The Great Recession has brought many challenges to Washington — a steep decline in state revenues that resulted in unprecedented budget deficits and economic hardships that have swept through communities across our state.
Unfortunately, the 2011 Legislature will likely be remembered for dra
matic cuts to many of the public services that are essential to our families and communities. The reductions in funding to education and health care will have long-lasting effects. The foundations of the public structures that underpin our state’s economy and quality of life have been weakened with
each cut, resulting in fractures that will take decades to repair.
As we assess the very real and human impacts of this budget, despair is not enough. We must begin now to enact policy changes that will help us recover and ensure our state’s future growth and prosperity. Together we must pur
sue forward-looking strategies and investments that will make our state stronger, ensure a stable recovery, and prepare us for any future economic downturns.

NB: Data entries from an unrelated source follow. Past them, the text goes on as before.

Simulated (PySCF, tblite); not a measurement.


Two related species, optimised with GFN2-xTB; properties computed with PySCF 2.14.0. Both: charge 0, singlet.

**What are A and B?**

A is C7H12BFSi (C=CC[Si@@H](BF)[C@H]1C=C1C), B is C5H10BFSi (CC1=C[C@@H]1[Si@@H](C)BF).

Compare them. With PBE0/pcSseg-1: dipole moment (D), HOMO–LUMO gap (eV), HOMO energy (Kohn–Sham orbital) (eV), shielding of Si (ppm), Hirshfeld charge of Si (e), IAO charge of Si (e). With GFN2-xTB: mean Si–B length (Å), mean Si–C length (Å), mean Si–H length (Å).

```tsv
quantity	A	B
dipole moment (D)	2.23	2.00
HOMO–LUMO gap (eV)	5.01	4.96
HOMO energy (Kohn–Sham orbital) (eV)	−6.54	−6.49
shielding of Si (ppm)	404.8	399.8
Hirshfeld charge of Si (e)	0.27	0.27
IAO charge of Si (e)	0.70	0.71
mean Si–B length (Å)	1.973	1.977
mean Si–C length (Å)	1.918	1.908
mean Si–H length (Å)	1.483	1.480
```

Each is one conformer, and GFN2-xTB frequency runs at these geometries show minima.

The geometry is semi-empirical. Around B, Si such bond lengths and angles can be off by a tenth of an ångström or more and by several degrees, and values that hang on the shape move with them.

The state budget is a reflection of our shared values and goals. The decisions made about the budget directly impact our ability to educate our children, maintain the health and well-being of our communities, and provide economic security to those in need. As we go forward we need to track the impact of the decisions we have made while charting a course toward prosperity.
Our vision includes four comprehensive values representing common ground on which Washingtonians can agree:
•Broadly available education and opportunity is fundamental to the future of our state.
•Public investments that maintain our state infrastructure and protect our natural resources create thriving communities.
•Quality of life in the state depends on healthy people and environment.
•We all need public supports and services that provide avenues to economic security.
These values should be an unwavering beacon guiding our choices as a state.
When we are thoughtful about our progress forward or the steps we have taken backward, then the choices before us are clearer. Using the value framework of education and opportunity, community, good health and prosperity, we can pursue strategies and investments that will achieve meaningful improvements. Along the way, we must measure our progress to provide us with a map of where we are and help us understand where we are headed.
If we are to be good stewards of our state then we must take a balanced approach to solving the fiscal challenges we face. While we witness a state budget that will undermine many essential public services, we continue to ignore rational changes to the revenue side of the ledger.
For example, our current state budget process fails to account for the billions of dollars spent each year on tax breaks — hundreds of special credits, exemptions, deductions and other tax preferences.
To create a more transparent and accountable state budget process, we must pursue reforms that would allow policymakers and the public to balance the costs and benefits of tax expenditures — spending in the tax code — against other important public priorities, like health care and education. Potential reforms include:
•Establish routine oversight by requiring renewal dates for all tax expenditures: Forcing tax expenditures to expire or “sunset” periodically would ensure they receive thorough and regular reviews by the Legislature — something that is missing from the current budgeting process.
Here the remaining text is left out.